Like last September’s operation in which IRA volunteers attacked army helicopters and engaged them in a running battle from the ground for five hours before disappearing into thick scrub. Or the time when a flame-thrower decimated an outpost and all in it but an embarrassed British army claimed no fatalities except some deaths a day later in “some place where they have peace.”
Despite a camera mounted on a 160 foot pole which records movements in the immediate outlying area, the barracks have been attacked countless times, including occasions of very high security.
“The Brits might be watching everything but they don’t know the country,” says McAllister, dragging heavily on another cigarette. “They might see farmer Joe go by with his cart every day at 11.00 but one day it’s not farmer Joe but IRA man Joe but they don’t know that and that’s why they could never win this territory.
“The IRA really would have to be the best guerrilla force in the world.”
“The IRA is accepted as part and parcel of living in Cross-maglen,” says Gerry Murray, proprietor and editor of the local newspaper, The Chronicle.
“The fact there’s a ceasefire is a great relief. You can reach out and touch and feel the relief. You know you aren’t going to get caught up in some violent explosion and you don’t have to worry about the kids.”
Most houses in the village centre are pockmarked with the shells of mortars. Children of the ’70s have kept their souvenirs of shrapnel and bullet cartridges collected after each gun battle. They remember the visits of IRA volunteers afterwards, admiring the collection of spent shells while surreptitiously retrieving the valuable ammunition clips.
Everyone has a story of near misses, incredible escapes. While at least 50 people file claims for housing damage after each mortar attack, few are successful in being compensated with the accompanying shock of it all. The IRA says its careful planning and speedy warnings have spared the lives of every civilian. Others say it is a miracle.
Despite republican assertions that the IRA has wide support in Crossmaglen, a 100 per cent nationalist town, and its immediate surrounds, the Social Democratic Labour Party still holds three of the five local council seats compared with Sinn Fein’s two.
“When the IRA comes into the pub selling their newsletter and tickets for the raffle everyone buys them, but quite a few will leave the paper behind when they leave,” says one local man.
“They might not agree with the IRA but few will create trouble for themselves.” Like their counterparts in Belfast and Derry, South Armagh’s paramilitaries also take on the policing role for a community which has a deep distrust of the RUC and British army. Plenty of young men have disappeared overnight to start new lives in London. Some again have disappeared without trace, their fate rumoured to be a shallow grave somewhere in the hills.

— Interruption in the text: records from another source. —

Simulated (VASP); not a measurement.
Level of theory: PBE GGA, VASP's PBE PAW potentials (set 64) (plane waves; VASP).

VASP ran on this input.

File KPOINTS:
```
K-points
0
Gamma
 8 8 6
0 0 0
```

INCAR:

Kneecappings are more rare here but people can still remember the 1970s when tar and feathering was acceptable. Just last year a gang of teenage vandals had their heads shaved and were forced to parade through the village wearing placards on their backs saying “I am a vandal” and “I am a thief.”
“I felt sorry for the lads but I didn’t lose any sleep over them,” says Murray, who did not report the incident in his local newspaper because “it served no purpose. I’m sure the families were extremely embarrassed, but what can you do?”
“A percentage of the population would say it’s got to be stopped but we don’t have a regular security of police protection here so we have to get our own security force to take care of it.”
“Claims for harassment by the security forces will increase depending on what regiment is in town,” says local solicitor Thomas Tiernan. “The marines and paratroopers are notorious and you can always tell when there’ll be trouble.”
The British army has made a number of out-of-court settlements of 10,000 pounds each following violent and unprovoked attacks on residents at checkpoints. Tiernan is unaware if any are removed from the village, it being difficult to distinguish one soldier from the other “with all that camouflage paint and the helmets.” Everyone has a tale of aggravation: dead rats tied by their tails to doorknobs, street lights being broken, animals let loose, constant and unnecessary checks on identity.
Over 1,000 troops descended on Crossmaglen in July, while the barracks were being expanded. It increased the population by almost 50 per cent and doubled the number of complaints, particularly from young women.
“They’d pull over their car at a checkpoint, keep them there for an hour or so and then another lot would pull the same woman in just a hundred yards up the road,” says Tiernan.
“I guess they think it’s a bit of craic. It’s not much craic for the women though.” The killing of local resident and Sinn Fein member, Feargal Caraher, by British soldiers in 1990 focused international attention on the actions of the army in Northern Ireland. While the army maintains that the 20-year-old was shot when the car he was travelling in failed to stop at a checkpoint, eyewitnesses told international lawyers at a community inquiry that the vehicle had been waved through before three soldiers knelt down and opened fire.
His widow, Margaret, and four-year-old son still live in Crossmaglen, their tiny home overshadowed by a monstrous army base.
“There are several things they could have done if they had wanted to stop him again but in all honesty they are not trained to wound,” says the petite 24-year-old. “They’re trained to shoot at your heart or your head. The chances of them not doing that are slim.”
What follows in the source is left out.